Proposition 4.1 The optimal search order \((i_1, \dots, i_n)\) is a permutation of \((1,2,\dots,n)\) such that \[\begin{equation*} \frac{c_{i_1}}{p_{i_1}} \le \frac{c_{i_2}}{p_{i_2}} \le \cdots \le \frac{c_{i_n}}{p_{i_n}} . \end{equation*}\]
We prove by contradiction. Consider a search order \(O = (k_1, \dots, k_n)\) which does not satisfy the above property. We will show that the search order \(O\) cannot be optimal.

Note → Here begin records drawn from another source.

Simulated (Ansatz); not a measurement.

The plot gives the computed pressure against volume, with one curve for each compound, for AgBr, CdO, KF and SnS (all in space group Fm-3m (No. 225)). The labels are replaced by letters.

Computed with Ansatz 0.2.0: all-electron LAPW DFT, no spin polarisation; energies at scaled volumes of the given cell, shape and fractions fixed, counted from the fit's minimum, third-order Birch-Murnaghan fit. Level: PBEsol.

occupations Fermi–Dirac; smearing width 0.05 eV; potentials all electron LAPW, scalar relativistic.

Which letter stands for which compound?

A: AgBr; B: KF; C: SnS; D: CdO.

Let \(i\) be the first position that does not satisfy the above order, i.e., \[ O = (k_1,k_2, \dots, k_{\ell},i,j,k_{\ell+3}, \dots, k_n), \] is such that \(c_i/p_i > c_j/p_j\). Now, consider a search order \(\tilde O\) where we interchange \(i\) and \(j\), i.e., \[ \tilde O = (k_1,k_2, \dots, k_{\ell},j,i,k_{\ell+3}, \dots, k_n). \] The cost of each search order is: \[\begin{align*} J(O) &= J(k_1, \dots, k_{\ell}) + P_{\ell} c_i + P_{\ell} (1-p_i)c_j + P_{\ell}(1-p_i)(1-p_j)J(k_{\ell+3}, \dots, k_n), \\ J(\tilde O) &= J(k_1, \dots, k_{\ell}) + P_{\ell} c_j + P_{\ell} (1-p_j)c_i + P_{\ell}(1-p_j)(1-p_i)J(k_{\ell+3}, \dots, k_n), \end{align*}\] where \(J(k_1, \dots, k_{\ell})\) is the expected cost of testing approaches \((k_1, \dots, k_{\ell})\) and \(P_{\ell}\) is the probability that the problem is not solved after testing \((k_1, \dots, k_{\ell})\) and \(J(k_{\ell+3}, \dots, k_n)\) is the expected cost of testing alternatives \((k_{\ell+3}, \dots, k_n)\). Note that \[\begin{align*} J(O) \le J(\tilde O) &\iff c_i + (1-p_i) c_j \le c_j + (1-p_j) c_i, \\ &\iff \frac {c_i}{p_i} \le \frac {c_j}{p_j}. \end{align*}\] Since we assumed that \(c_i/p_i > c_j/p_j\), we have \(J(O) > J(\tilde O)\). Thus, search order \(O\) is not optimal.
4.2 Minimizing cost of a matching
Consider a weighted bi-partite graph with two sets of \(n\) vertices: \(\ALPHABET U\) and \(\ALPHABET V\). There are weights \((a_1, \dots, a_n)\) and \((b_1, \dots, b_n)\) associated with vertices \(\ALPHABET U\) and \(\ALPHABET V\), respectively. For ease of notation, we assume that the nodes are indexed such that \[ b_1 \ge b_2 \ge \cdots \ge b_n. \] We want to choose a permutation \((π_1, \dots, π_n)\) of \((1,\dots,n)\) to minimize \[ J(π) = \sum_{i=1}^n a_{π_i} b_i. \]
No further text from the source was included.